I am studying calculus of variations, and I see functions of this sort quite a bit: $$F(x,y,\dot{y})$$ Why is $\dot{y}$ mentioned in these functions? Is it incomplete to simply state that $F(x,y,\frac{dy}{dx})$ is equivalent to some $G(x,y)$?
Also, let's say I introduce a variable $\bar{y}$, such that $$\bar{y}(x) = y(x) + \epsilon \eta (x)$$ for some $\epsilon \in \mathbb{R}$ and $\eta$ is some arbitrary function of $x$ And decide to differentiate $F(x,\bar{y},\frac{d\bar{y}}{dx})$ wrt $\epsilon$. I expected something like this from the chain rule: $$\frac{dF}{d\epsilon} = \frac{dF}{dx} \frac{dx}{d\epsilon} + \frac{dF}{d\bar{y}} \frac{d\bar{y}}{dx} \frac{dx}{d\epsilon} + \frac{dF}{d\bar{y}'} \frac{d\bar{y}'}{dx} \frac{dx}{d\epsilon}$$ However, from this video: https://www.youtube.com/watch?v=sFqp2lCEvwM&list=PLdgVBOaXkb9CD8igcUr9Fmn5WXLpE8ZE_&index=2 at 4:46, you can see that $$\frac{dF}{d\epsilon} = \frac{dF}{d\bar{y}} \frac{d\bar{y}}{d\epsilon} + \frac{dF}{d\bar{y}'} \frac{d\bar{y}'}{d\epsilon}$$.
Of course, in the video they are deriving the Euler-Lagrange equation, so $x$ does not depend on $\epsilon$ and gets cancelled, but the other terms survive.
What am I missing here?
Why is $\dot{y}$ is mentioned in these functions? Is it incomplete to simply state that $F\left(x,y,\frac{dy}{dx} \right)$ is equivalent to some $G(x,y)$?
$F(x,y,\dot{y})$ is a function of $3$ variables. These variables are independent. We use this function as a functional that depends on variable $x$, function $y$ and its first derivative. Notation can be a little bit misleading (we just denote the third variable as $\dot{y}$). So it is not equivalent to some function $G(x,y)$, because we're considering arguments $y$ and $\dot{y}$ as independent (even though eventually third argument $\dot{y}$ appears to be first derivative of $y$).

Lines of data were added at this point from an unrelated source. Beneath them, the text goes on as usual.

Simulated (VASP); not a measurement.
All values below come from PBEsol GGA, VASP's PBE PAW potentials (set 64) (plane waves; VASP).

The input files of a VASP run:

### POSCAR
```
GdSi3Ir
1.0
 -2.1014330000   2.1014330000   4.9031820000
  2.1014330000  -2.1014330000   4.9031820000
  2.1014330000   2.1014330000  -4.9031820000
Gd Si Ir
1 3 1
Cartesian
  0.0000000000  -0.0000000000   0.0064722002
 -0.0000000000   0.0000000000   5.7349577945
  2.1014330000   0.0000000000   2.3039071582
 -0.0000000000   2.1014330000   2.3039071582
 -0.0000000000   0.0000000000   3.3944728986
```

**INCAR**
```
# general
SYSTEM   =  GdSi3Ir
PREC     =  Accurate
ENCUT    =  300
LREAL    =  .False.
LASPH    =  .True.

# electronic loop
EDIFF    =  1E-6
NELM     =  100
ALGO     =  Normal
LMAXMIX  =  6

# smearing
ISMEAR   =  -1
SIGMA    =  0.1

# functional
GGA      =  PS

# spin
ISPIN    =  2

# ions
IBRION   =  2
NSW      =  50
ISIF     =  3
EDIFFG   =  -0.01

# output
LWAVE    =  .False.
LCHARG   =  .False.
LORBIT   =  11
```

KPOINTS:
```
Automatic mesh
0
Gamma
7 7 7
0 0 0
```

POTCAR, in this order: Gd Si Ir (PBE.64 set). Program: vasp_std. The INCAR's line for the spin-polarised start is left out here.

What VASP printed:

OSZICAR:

Regarding your second questing, as already has been pointed in comments, $x$ does not depend on $\varepsilon$, so applying chain rule you get $$ \frac{dF}{d\epsilon} = \frac{dF}{d\bar{y}} \frac{d\bar{y}}{d\epsilon} + \frac{dF}{d\bar{y}'} \frac{d\bar{y}'}{d\epsilon}. $$